This week, could see South Africa falling even further into junk as it looks like it is about to lose its only stable outlook on its credit ratings.
In a Bloomberg survey, 16 economists out of 22 think that S&P Global Ratings will change its outlook to negative on Friday. S&P already hold South Africa’s foreign currency debt at two levels below investment grade and another downgrade could be on the horizon.
This follows Moody’s Investors Service changing its outlook to negative a couple of weeks ago after the Finance Minister, Tito Mboweni described that due to the billions being spent to bail out Eskom, the fiscal outlook is rapidly deteriorating.
In May, S&P warned in its assessment that continued fiscal deterioration, mounting external financing pressures and structurally weaker economic performance could prompt the rating service to lower the nations credit assessment.
So What is the Rating Risk
If there is a further downgrade, it will take the country even longer to recover its investment grade status at S&P. Also, Moody’s investment grade will look more out of alignment with S&P and Fitch Ratings.
For the current credit rating from Moody’s to remain unchanged there will need to be a real fiscal strategy that aims to contain the rise in debt.
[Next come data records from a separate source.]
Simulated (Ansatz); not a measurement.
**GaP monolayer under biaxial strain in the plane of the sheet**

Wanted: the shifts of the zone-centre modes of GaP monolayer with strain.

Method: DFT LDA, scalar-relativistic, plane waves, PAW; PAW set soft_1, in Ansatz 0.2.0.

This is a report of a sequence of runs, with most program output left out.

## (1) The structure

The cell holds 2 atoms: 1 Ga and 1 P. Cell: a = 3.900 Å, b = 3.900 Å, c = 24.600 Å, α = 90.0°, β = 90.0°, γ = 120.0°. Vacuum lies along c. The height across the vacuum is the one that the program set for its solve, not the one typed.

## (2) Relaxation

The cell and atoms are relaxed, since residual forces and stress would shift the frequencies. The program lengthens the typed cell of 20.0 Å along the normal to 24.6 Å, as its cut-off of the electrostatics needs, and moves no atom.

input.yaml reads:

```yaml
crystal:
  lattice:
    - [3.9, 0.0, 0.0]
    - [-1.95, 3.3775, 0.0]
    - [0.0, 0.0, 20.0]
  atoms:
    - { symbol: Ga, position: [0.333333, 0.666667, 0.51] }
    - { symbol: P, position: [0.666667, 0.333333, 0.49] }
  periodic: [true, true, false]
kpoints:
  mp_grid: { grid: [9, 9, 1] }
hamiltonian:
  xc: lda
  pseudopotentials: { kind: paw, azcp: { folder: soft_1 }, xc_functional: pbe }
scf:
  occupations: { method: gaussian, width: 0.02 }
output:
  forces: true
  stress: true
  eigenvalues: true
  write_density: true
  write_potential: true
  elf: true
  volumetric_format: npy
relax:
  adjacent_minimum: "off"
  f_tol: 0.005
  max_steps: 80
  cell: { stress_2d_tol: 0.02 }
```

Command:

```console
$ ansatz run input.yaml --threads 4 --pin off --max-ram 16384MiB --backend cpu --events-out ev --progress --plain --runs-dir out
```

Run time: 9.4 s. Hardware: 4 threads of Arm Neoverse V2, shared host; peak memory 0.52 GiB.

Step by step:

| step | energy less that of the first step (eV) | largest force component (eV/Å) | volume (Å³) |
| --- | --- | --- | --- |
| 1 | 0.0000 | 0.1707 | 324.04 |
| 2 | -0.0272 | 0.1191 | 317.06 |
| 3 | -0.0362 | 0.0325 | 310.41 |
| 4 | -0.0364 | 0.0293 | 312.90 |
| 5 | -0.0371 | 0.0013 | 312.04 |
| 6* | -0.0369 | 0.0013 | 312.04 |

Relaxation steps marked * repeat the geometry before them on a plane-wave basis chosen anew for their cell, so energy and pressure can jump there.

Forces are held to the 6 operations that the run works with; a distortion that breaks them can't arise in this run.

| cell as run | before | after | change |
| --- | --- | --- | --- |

In a Bloomberg survey, 86% of economists said that Moody’s will take South Africa to junk next year.
A downgrade by Moody’s will force South Africa out of the FTSE World Government Bond Index, which could spark sell offs and outflows of $15 billion according to the Bank of New York Mellon. It will also increase the borrowing costs and make it even more difficult for government to finance the budget.